This is still happening in 2.7.4 (see #12776).

comment:17 follow-up: Changed 8 years ago by datallah

Ticket #12776 has been marked as a duplicate of this ticket.

comment:18 in reply to: ↑ 17 Changed 8 years ago by dodys

Replying to datallah:

Ticket #12776 has been marked as a duplicate of this ticket.

Yeah I have this same issue, only works if invisible.

datallah do you want me to attach the file here or create another ticket?

comment:19 Changed 8 years ago by datallah

dodys, you can attach it here. Please also provide a debug log.

comment:20 Changed 8 years ago by pva

Reported in Gentoo. Here is pidgin log with backtrace at the end: https://bugs.gentoo.org/attachment.cgi?id=252539

comment:21 Changed 8 years ago by darkrain42

Ticket #12832 has been marked as a duplicate of this ticket.

comment:22 Changed 8 years ago by Robby

Reported for Adium 1.4.1 (libpurple 2.7.5): http://pastebin.com/SC2AkjqU.

comment:23 Changed 8 years ago by darkrain42

  • Cc salinasv added

comment:24 Changed 8 years ago by Robby

This one is really biting us after the release of 1.4.1.

xnyhps said this in #adium-devl: "Those crashes are weird, seems to happen when cleaning up SSL connections of a UPnP request... is UPnP even usable over SSL?"

comment:25 Changed 8 years ago by Robby

#a14584, we'll try to retrieve some debug logging.
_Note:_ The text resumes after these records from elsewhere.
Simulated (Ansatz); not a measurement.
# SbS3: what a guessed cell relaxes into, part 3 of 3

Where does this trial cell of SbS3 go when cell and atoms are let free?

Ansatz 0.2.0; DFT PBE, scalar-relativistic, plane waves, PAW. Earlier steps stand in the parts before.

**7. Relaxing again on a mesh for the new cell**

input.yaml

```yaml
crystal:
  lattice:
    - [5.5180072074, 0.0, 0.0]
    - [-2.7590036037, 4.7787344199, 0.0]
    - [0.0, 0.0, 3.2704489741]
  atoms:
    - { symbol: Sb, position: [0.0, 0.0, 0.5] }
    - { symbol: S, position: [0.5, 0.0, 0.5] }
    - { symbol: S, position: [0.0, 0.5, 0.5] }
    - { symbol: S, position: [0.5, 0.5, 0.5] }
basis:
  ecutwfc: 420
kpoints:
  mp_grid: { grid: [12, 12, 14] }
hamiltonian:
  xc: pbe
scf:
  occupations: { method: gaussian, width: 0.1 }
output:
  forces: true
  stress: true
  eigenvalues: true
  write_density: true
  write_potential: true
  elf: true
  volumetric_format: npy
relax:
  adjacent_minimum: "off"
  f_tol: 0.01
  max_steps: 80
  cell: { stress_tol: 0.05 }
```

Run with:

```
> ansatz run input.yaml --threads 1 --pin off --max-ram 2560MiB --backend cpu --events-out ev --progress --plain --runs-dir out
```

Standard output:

comment:26 Changed 8 years ago by darkrain42

The Adium ticket got updated with a relevant debug log (the last crash/debug log of the three). Looking at the code, I have at least an idea about what's going on here.

There are various calls to cb in the upnp code that really should be asynchronous (at least one has a comment as such). One possibility (though I didn't see a code path that looked like it would cause this):

  • Port mapping fails, which calls purple_network_set_upnp_port_mapping_cb
  • port_network_set_upnp_port_mapping_cb calls purple_upnp_remove_port_mapping (in the if (!success) branch) and assigns the result to listen_data->mapping_data.
  • purple_upnp_remove_port_mapping *synchronously* calls the specified callback, which is run before listen_data->mapping_data is assigned (so listen_data->mapping data becomes a stale pointer).

Unfortunately, my brain hurts now.

comment:27 Changed 8 years ago by Robby

Okay, I've set up #a14650 since the previous ticket was a bit of a mess.

comment:28 Changed 8 years ago by QuLogic

Ticket #12996 has been marked as a duplicate of this ticket.

Changed 8 years ago by dodys

pidgin 2.7.7-1

comment:29 Changed 8 years ago by dodys

I've attached a new log because I still have problems in pidgin 2.7.7-1 Just to remember, msn crashes all the time, it has been take a while now to crash but still crashing, I'm running it on Arch linux. Any doubt just ask =]

comment:30 Changed 8 years ago by MarkDoliner

Anyone know how to reproduce this bug? Does it happen at sign on? Or after sending/receiving a file? Or after closing an IM window? Or is it totally random? Is it 100% reproducible, or does it happen only sometimes?

I think it would be helpful to see the values of some variables from the backtrace. If anyone sees this crash again and is able to load the core file in gdb...

  1. Type "frame N" where N is the number of the frame for the purple_network_listen_cancel function. In dodys's most recent backtrace this is frame 1.
  2. print *listen_data
  3. print *(listen_data->mapping_data)

Thanks!

comment:31 Changed 8 years ago by Robby

The people that have reported this crash on the Adium forums said this:

Well, since I updated Adium to the newest 1.4.1 version it'll automatically close after 10 seconds. It does connect all my accounts but 10 or 15 seconds after that it crashes

It has been crashing for me too since I updated to 10.6.5 and adium 1.4.1 usually within a few mins.

Last edited 6 years ago by Robby (previous) (diff)

comment:32 Changed 8 years ago by Ext3h

@MarkDoliner It seems completly random, even when you are idle. But i noticed in the logs, that the crash only occures if upnp has failed before. (UPnP also seems to fail at random)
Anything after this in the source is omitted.